Singleton said he’s concerned about transwomen athletes dominating in their sport over cis-women and said the bill aims to level the playing field for athletes of all genders.

But that doesn’t pass the “smell test,” said Atlanta mom Leah Davis, whose child Ricky identifies as nonbinary. She said lawmakers’ efforts would be better spent protecting trans Georgians rather than enacting legislation in “this one area where there might conceivably be some incremental advantage.”

 

Competing to Compete

If HB 747 passes, GHSA “is either going to be in the very unpopular position of standing by a few trans athletes and calling a sport a co-ed sport, or they’re going to designate it male and female and be in the position of policing what is under somebody’s shorts,” Leah said.

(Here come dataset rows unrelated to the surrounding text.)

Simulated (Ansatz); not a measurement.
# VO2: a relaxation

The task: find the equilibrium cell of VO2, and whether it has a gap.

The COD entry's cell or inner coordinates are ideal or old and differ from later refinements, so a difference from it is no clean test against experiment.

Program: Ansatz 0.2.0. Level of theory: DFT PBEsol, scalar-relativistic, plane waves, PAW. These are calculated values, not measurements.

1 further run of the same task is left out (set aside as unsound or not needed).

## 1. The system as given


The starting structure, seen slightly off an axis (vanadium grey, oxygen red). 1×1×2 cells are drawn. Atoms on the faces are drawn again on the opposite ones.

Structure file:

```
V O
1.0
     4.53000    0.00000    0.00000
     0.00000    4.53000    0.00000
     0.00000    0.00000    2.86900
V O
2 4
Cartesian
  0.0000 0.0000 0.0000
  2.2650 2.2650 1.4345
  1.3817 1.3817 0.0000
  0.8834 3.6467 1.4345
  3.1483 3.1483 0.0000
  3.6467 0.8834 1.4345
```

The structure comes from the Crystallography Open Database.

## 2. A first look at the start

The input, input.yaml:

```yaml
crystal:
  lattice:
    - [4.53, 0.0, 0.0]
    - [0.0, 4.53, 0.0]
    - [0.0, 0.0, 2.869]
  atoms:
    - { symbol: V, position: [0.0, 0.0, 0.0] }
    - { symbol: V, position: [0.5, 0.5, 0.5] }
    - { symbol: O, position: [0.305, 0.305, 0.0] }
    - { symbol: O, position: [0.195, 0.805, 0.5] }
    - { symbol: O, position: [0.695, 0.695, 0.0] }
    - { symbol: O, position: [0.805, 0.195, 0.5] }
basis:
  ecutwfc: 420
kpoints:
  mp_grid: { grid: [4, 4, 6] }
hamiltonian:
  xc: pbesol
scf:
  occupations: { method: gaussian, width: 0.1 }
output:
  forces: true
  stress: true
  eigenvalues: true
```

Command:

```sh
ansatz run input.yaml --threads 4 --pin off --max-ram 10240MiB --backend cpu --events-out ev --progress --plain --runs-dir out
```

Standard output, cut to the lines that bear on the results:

The Davises know firsthand what it means to face gender discrimination in athletics. In seventh and eighth grade at their school in DeKalb County, Ricky wasn’t allowed to try out for the basketball team.

“We brought up the law stating that you must accommodate if you don’t have a sports team of their gender, so even if I did identify as female I should still be able to try out for the boy’s team just because they don’t have a girls team,” they said.

The school accommodated by adding a cheerleading squad, which Ricky went full-force with for two years, until she asked to wear pants instead of a skirt. Ricky was told no because it wouldn’t be “uniform” if all the squad wasn’t wearing skirts.

“I said, ‘If a guy was on the cheer squad you’d let him have pants because you wouldn’t want a guy in a skirt. It will still be uniform if it’s in the right colors and design and everything.’ And their response was, ‘You’re not a guy,’” Ricky said.

 

Does ‘fair and equal competition’ Equal Gender Equality in Sports?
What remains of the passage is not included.